Tuesday, June 23, 2009

Episode #48: Parse-a-Palooza

Hal takes a step back:

Over the last several weeks we've been parsing a lot of different kinds of data using all sorts of different shell idioms. Ed pointed out that it might not be obvious to you, our readers, why we might pick one tool for a certain job and then use a completely different tool for another task. So he suggested a "meta-post" where we talk about the various parsing tools available in our shells and why we might pick one over the other for certain kinds of problems. Great idea Ed!

Then he suggested that I take a whack at starting the article. Bad idea Ed! Though I'm sure Ed did, and still does, think he was brilliant twice with this. Honestly, I've been solving these problems in the shell for so long that my parsing tool choices have become unconscious (some scurrilous wags would suggest that it's always been that way), and it was actually a little difficult to come up with a coherent set of rules for choosing between cut, awk, and sed. But here goes:


  1. cut is definitely the tool of choice if you need to extract a specific range of characters from your lines of input. An example of this would be extracting the queue IDs from file names in the Sendmail message queue, as I did in Episode 12:

    grep -l spammer@example.com qf* | cut -c3- | xargs -I'{}' rm qf{} df{}

    cut is the only tool that allows you to easily pull out ranges of characters like this.


  2. cut is also useful when your input contains strongly delimited data, like when I was parsing the /etc/group file in Episode 43:

    cut -f1,4 -d: /etc/group


  3. awk, of course, is the best tool to use when you're dealing with whitespace delimited data. The canonical example of this is using awk to pull out process ID info from the output of ps:

    ps -ef | awk '{print $2}'


  4. awk also has a variety of built-in matching operators, which makes it ideal when you only want a subset of your input lines. In fact, because awk has the "-F" option to specify a different delimiter than just whitespace, there are times when I prefer to use awk instead of cut on strongly delimited input. This is typically when I only want the data from some of the input lines and not others. Paul learned this in Episode 13:

    awk -F'|' '/CVE-2008-4250/ {print $1}' | sort -u

    Remember, if you find yourself piping grep into cut, you probably should be using awk instead.


  5. I use sed when I need to parse and modify data on the fly with the flexible matching power of regular expressions. For example, there's this bit of sed fu to extract browser names from Apache access_log files that I concocted for Episode 38:

    sed -r 's/.*(MSIE [0-9]\.[0-9]|Firefox\/[0-9]+|Safari|-).*/\1/' access_log*


Rules, of course, are made to be broken. YMMV, and so on. But I hope these will help all of you when you're trying to figure out the best way to solve a parsing problem in the Unix shell.

Ed jumps in:
You know, Hal, I have a confession to make, just between the two of us and the growing multitude of faithful readers of this blog. I envy you. There I said it. And, my envy is not just because of your thick, luxurious hair (which is a certain sign of a deal with the devil, if you ask me... but I digress). No, my envy is based primarily on all of the great options you and your beloved bash have for parsing text. The cmd.exe parsing options pale in comparison to the splendors of cut, awk, and sed. But, as they say, you gotta dance with the one that brung ya, so here is how I approach parsing my output in cmd.exe.

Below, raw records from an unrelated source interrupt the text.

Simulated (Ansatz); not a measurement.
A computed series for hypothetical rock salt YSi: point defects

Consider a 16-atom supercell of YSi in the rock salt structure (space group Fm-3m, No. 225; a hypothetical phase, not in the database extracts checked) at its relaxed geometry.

Following your lead, Hal, here are the rules, followed in order, that I apply when parsing output in cmd.exe:

  1. Starting from first principles, I see if there is a line of output of a command that already has what I want in it, and whether that line is acceptable for me to use by itself. If so, I just compose the appropriate syntax for the find or findstr commands to locate the line(s) that I'm interested in. For example, I did this in Episode #6 to create a command-line ping sweeper with this command:

    C:\> FOR /L %i in (1,1,255) do @ping -n 1 10.10.10.%i | find "Reply"

    Because the only output lines I'm looking for have the text "Reply" in them, no parsing is necessary. This is a lucky break, and in cmd.exe, we take all the lucky breaks we can. If I need regex, I use findstr instead of the find command.

  2. When the output I'm looking for won't work "as-is", and I need to change the order, extract, or otherwise alter output fields, I've gotta do some more intricate parsing. Unlike the various options bash users have, we don't really have a lot to brainstorm through with cmd.exe. Most of our parsing heavy lifting is done with the FOR /F command. This is the most flexible of all FOR commands in Windows, allowing us to parse files, strings, and the output of a given command. In fact, if you ever want to assign a shell variable with the value of all or part of the output of a command in cmd.exe, you are going to likely turn to FOR /F loops to do it, whether you want to parse the output or not.

    The syntax of a FOR /F loop that iterates over the output of [command1], running [command2] on whatever you've parsed out looks like this:

    C:\> FOR /F ["options"] %i in ('[command1]') do @[command2]

    FOR /F takes each line of output from [command1], and breaks it down, assigning portions of its output to the iterator variable(s) we specify, such as %i in this example. The "options", which must be surrounded in double quotes, are where we get to specify our parsing. One of our options is how many lines we want to skip in the output of [command1] before we want to start our parsing operation. By indicating "skip=2", we'd skip the first two lines of output, often column titles and a blank line or ------ separators.

    Once we skip those lines, FOR /F will parse each line based on additional options we specify. By default, FOR /F breaks lines down using delimiters of spaces and tabs. To use something else, such as commas and periods, you could specify "delims=,.". All such characters will be sucked out of our output, and the remaining results will be assigned to the variables we specify. If I have output text that includes one or more annoying characters that I want to go away, I'll make it a delimeter. I did this in Episode #43 to get rid of a stray * that the "net localgroup" command put in its output.

    Once we specify our skip and delims (with syntax like "skip =2 delims=,."), we then have the option of associating variables with output elements using the "tokens=" syntax. If we just want the first item that is not part of our delimiters to be assigned to our %i variable, we don't have to specify "tokens=[whatever]" at all. But, suppose we wanted the first and third elements of the output of command1 to be assigned to our iterator variables. We'd then specify "tokens=1,3". Note that we don't have to actually create any more variables beyond the initial that we specify (%i in a lot of my examples), because the FOR /F command will automatically make the additional variable associated with our tokens declaration by simply going up the alphabet. That is, if we specify FOR /F "tokens=1,3" %i ... the first component of our output other than our delimiters will be assigned to variable %i, and the third component will be assigned to %j. The FOR /F loop auto creates %j for us. We can also specify ranges of tokens with "tokens=1-5", which will automatically assign our first component of output to our first variable (such as %i) and auto create %j, %k, and so on for us, up to five variables in this example. And, finally, if you want the first element of your output dumped into your first variable, and everything else, including delimiters, dumped into a second variable, you could specify "tokens=1,*" as I did in Episode #26.

    Whew! That's an ugly form of parsing, but it usually does what we need.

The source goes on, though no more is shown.